Ben Gibbard has produced a record which will appeal to himself… and that’s about it. This cover of Teenage Fanclub’s Bandwagonesque is one of the least essential albums this year.
|Artist: Ben Gibbard
Album Title: Bandwagonesque
Genre: Indie Rock
There are few instances in musical history where artists have been permitted to so wholly demonstrate their devotion to and adoration of their favourite album as plainly Ben Gibbard’s new cover album of Teenage Fanclub’s Bandwagonesque. I can understand the appeal to Gibbard, and as a musician myself if I ever had the chance to record my own version of Interpol’s Turn on the Bright Lights I’d jump at the chance. I’d also like the think I’d have enough self-awareness to know an album like that would appeal to only one person in the world (no prizes for guessing who).
So with Gibbard’s cover album here the prime question on everyone’s lips should be: why should anybody care about this project? It’s a classic example of self-indulgence from a man who’s got enough industry cred, experience, time and money to be able to make this record, but from a consumer point of view, what’s the point of us getting invested in someone who’s doing nothing but indulging their musical fantasies and demonstrating their undying fandom? I’m sure it was fun for Gibbard but that doesn’t necessitate it will be any fun for us.

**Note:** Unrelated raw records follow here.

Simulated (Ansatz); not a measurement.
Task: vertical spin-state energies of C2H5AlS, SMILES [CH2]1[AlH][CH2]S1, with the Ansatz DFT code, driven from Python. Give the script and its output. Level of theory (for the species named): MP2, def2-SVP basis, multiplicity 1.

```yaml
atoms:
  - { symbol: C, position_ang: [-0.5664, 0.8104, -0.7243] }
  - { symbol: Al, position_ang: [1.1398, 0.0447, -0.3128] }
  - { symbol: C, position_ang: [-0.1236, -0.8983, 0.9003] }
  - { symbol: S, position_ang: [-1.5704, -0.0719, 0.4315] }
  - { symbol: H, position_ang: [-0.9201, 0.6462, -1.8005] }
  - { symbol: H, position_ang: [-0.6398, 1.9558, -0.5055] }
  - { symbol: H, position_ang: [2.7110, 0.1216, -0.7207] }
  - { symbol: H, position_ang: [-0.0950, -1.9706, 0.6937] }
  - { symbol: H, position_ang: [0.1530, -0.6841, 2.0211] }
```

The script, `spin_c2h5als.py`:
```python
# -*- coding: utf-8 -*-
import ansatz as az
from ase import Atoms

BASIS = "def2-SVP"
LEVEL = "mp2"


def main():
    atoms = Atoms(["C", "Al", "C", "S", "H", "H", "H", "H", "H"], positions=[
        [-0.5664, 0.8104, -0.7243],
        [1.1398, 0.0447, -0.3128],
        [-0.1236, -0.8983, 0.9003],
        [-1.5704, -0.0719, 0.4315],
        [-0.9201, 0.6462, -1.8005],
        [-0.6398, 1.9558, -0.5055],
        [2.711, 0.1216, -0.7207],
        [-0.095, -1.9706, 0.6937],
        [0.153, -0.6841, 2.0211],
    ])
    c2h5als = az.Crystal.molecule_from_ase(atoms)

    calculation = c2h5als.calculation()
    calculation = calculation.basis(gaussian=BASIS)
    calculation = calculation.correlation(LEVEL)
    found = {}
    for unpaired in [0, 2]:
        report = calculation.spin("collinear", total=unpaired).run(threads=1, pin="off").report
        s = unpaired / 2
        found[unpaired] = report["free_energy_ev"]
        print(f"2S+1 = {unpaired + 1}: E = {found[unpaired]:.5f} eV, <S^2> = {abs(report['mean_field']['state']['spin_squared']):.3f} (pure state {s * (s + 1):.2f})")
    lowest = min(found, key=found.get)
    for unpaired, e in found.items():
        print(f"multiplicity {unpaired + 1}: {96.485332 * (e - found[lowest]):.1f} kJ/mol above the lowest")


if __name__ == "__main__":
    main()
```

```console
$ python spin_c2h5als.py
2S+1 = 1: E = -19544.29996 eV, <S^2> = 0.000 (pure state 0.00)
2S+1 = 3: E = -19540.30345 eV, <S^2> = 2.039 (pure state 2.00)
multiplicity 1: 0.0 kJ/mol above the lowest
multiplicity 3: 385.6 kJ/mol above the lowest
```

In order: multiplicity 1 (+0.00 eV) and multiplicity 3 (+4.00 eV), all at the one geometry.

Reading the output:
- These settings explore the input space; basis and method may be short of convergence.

Let’s go back to the original Teenage Fanclub version. Having listened to it for the first time last week I was decidedly underwhelmed. I’m sure at the time (1991) this would have seriously tapped into the musical zeitgeist of the moment. The album comes straight out of the alternative-rock underground, blending contemporary shoegaze-leaning, lo-fi guitar-led stoner sounds with an injection of Beatles and Velvet Underground inspired melodies. Tonally it’s akin to early REM but is more lax in that 90s pizza boy slacker kind of way. Did anyone care about anything in the early-to-mid-90s? The album is so painfully of its time it’s genuinely awkward to listen to. While their contemporaries like Pavement have aged well in large part due to their comedy, or My Bloody Valentine due to their innovation and accomplished (if homogenous) sound, Teenage Fanclub disappeared as quickly as the musical fads and penchants they adhered to.
It’s because of the nature of the original album’s musical ingredients that makes it such an ill fit for Gibbard. I’m a big fan of Gibbard’s main band, Death Cab for Cutie, and one of their defining characteristics is how safe and clean their sound is. The band’s weakest moments have always come when they tried to experiment or be less tightly-wound. Because of Gibbard’s logical mentality and his scientist’s brain he is literally incapable of producing muddy music (that doesn’t like it’s been painstakingly produced to sound muddy). As a consequence when Gibbard covers the dirtier tracks on Bandwagonesque like ‘Satan’ it feels like your ears are being boxed by two cold, flat, floppy pancakes.
Gibbard’s strengths, and therefore the record’s strengths, revolve around melody, and he’s on much surer footing on tracks like ‘Star Sign’ and ‘December’. It’s nice to listen to but always undercut by the feeling that any initial power the original had with these tracks is diminished in transition. Part of the problem is his vocals, uncharacteristically lacklustre, like a man who doesn’t believe the words he’s singing (strange for someone producing their favourite album, no?). Therefore his guitar playing shines through in place, which is a nice surprise as it’s not often he gets to demonstrate such proficiency with the instrument.
This is an album I would only recommend to people who like both Teenage Fanclub and Death Cab for Cutie, and even that would be with reservations. ‘Guiding Star’ towards the back end of the album almost makes it all worth it, but ultimately there won’t be many albums more skippable than Bandwagonesque this year.